Favor
Middle English (in the noun sense ‘liking, preference’): via Old French from Latin favor, from favere ‘show kindness to’ (related to fovere ‘cherish’).
wiktionary
From Middle English favour, favor, faver, from Anglo-Norman favour, from mainland Old French favor, from Latin favor(“good will; kindness; partiality”), from faveō(“to be kind to”). Respelled in American English to more closely match its Latin etymon. Compare also Danish favør(“favor”), Irish fabhar(“favor”), from the same Romance source.
etymonline
favor (n.)
c. 1300, "attractiveness, beauty, charm" (archaic), from Old French favor "a favor; approval, praise; applause; partiality" (13c., Modern French faveur), from Latin favorem (nominative favor) "good will, inclination, partiality, support," coined by Cicero from stem of favere "to show kindness to," from PIE *ghow-e- "to honor, revere, worship" (cognate: Old Norse ga "to heed").

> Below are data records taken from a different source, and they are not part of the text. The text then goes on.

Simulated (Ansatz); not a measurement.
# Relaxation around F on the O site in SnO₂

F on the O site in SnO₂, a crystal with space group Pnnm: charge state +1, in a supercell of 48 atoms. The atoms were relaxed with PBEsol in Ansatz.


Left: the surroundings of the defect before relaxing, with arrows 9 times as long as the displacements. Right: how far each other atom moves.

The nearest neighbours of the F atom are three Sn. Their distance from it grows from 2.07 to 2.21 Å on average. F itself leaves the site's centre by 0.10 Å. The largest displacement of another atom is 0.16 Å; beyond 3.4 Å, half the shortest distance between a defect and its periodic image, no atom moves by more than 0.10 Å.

Meaning "good will, kind regard" is from mid-14c. in English; sense of "act of kindness, a kindness done" is from late 14c. Meaning "bias, partiality" is from late 14c. Meaning "thing given as a mark of favor" is from late 15c. Phrase in favor of recorded from 1560s.
favor (v.)
mid-14c., "to regard with favor, indulge, treat with partiality," from Old French favorer, from favor "a favor, partiality" (see favor (n.)). Meaning "to resemble, look somewhat like" is from c. 1600. Related: Favored; favoring.